Suddenly you’re afraid and you don’t know what you’re afraid of. Do you ever get that feeling?” I did, in fact, have that feeling the day it arrived on my doorstep. It was the first day of fall, and rather than going to Tiffany’s to recoup, Breakfast at Tiffany’s, my dear friend, came to me.
The true test of a classic is its ability to hold up over time. I was introduced to Summer Crossing as I wound my way through rural Alabama—near Capote’s childhood home, no less. And I spent Hurricane George ensconced in The Grass Harp. In high school I tried to dye my hair to look like Holly Golightly’s, and I plucked warm chestnuts from the hands of the old woman in “A Christmas Memory.”

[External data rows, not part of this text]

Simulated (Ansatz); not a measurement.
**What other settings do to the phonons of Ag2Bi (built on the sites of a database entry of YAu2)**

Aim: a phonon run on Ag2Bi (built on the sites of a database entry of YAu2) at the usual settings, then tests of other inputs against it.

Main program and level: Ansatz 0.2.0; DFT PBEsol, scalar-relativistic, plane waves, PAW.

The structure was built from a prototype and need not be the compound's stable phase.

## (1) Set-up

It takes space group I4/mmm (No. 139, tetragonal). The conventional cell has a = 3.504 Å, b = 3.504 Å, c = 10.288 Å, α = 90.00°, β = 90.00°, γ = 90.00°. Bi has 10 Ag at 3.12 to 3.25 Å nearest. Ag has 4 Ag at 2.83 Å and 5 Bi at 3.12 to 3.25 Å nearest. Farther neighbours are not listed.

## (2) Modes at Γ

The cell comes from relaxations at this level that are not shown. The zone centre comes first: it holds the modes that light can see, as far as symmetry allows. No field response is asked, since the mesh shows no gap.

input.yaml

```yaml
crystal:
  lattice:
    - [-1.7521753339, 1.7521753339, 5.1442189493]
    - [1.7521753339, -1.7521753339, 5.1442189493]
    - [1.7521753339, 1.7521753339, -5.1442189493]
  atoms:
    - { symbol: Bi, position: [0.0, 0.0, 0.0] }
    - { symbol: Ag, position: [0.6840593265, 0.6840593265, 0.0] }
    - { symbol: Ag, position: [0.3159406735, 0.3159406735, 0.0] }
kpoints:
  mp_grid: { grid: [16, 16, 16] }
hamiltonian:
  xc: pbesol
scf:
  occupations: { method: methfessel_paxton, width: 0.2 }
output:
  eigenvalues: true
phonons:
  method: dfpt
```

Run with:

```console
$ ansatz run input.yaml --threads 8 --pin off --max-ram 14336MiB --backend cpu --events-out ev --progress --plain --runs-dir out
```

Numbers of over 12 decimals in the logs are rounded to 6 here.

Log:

Capote’s masterpiece, Breakfast at Tiffany’s transcends time. His skinny, streaky-haired country-bumpkin-cum-socialite, Holly Golightly, is one of the most recognized names in pop culture. Now
Breakfast at Tiffany’s is being reissued for its 50th anniversary.
While rereading, the loquacious Mr. Capote transports us back in time with his writing—back to the era of old-world glamour with cocktail hours, powder rooms, tawdry parties and old New York. A place where the Lindsey Lohans and Britney Spears’ were traded for Audreys, Marilyns, Jackies and Graces.
The novella Breakfast at Tiffany’s and its short-story counterparts—“House of Flowers,” “A Diamond Guitar” and “A Christmas Memory”—are each chock full of beautifully strung-together words.
Each of Capote’s stories is an ode to its place and time, making a reader nostalgic for things they’ve only read. Perhaps Capote’s stories resonate because they’re so dead-on in capturing the human condition.
Breakfast at Tiffany’s is still a deliciously stunning morsel of literature. Though the ending is not as bright as the movie version, the real tragedy is that the story has to end at all.
Armchair Interviews says: 50 years old and still stunning.